It’s also easy to forget just how important game audio can be for a game’s emotional centre; sweeping music, like in film, is often used to elicit very specific emotions from its audience. Voice acting is still relatively recent additions to the medium’s storytelling tools, therefore many releases had to rely on music to effectively convey specific emotions.

Japanese composer Nobuo Uematsu made a name for himself by crafting gorgeously evocative orchestral pieces, all arranged through limited sound channels and MIDI sequencers, for the storied Final Fantasy franchise. As the series moved onto newer, more powerful hardware, Uematsu only grew more ambitious with his arrangements, though he mostly stuck to these digitized means. This format has done little to hinder his reputation, having been deemed the “John Williams of the video game world” by numerous critics and lauded as one of the most influential modern classical composers in his field.
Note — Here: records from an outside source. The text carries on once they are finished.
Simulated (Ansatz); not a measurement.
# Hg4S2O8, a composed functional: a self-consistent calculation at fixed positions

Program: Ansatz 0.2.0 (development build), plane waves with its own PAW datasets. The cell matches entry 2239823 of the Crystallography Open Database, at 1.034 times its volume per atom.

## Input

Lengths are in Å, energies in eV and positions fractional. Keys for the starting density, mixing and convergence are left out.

Some soundtracks also exhibit numerous bizarrely inventive quirks of their own; Katamari Fortissimo Damacy, the soundtrack to the inherently Japanese Playstation 2 title Katamari Damacy, is one such soundtrack. Blending such disparate genres as Shibuya-kei, jazz, lounge and chiptune into one incredibly manic and colorful whole, Katamari Fortissimo Damacy transcends what video game soundtracks strive to be. Though not wholly made up of original works, another recent and varied example of this is the neon-drenched nightmare that is Hotline Miami 2: Wrong Number. Featuring a thrilling mix of percussive electro-house synths and atmospheric, Carpenter-esque ambiance, Wrong Number’s soundtrack stands out as one of the year’s most impressive albums.

Though video games have long been the butt end of geek culture stereotypes and jokes, their influence on surrounding media is undeniable. Whether a wholly original collection of songs or a finely curated set of licensed pieces, video game soundtracks should not be ignored simply by virtue of being part of an interactive product. You don’t need to be good at video games to appreciate great music.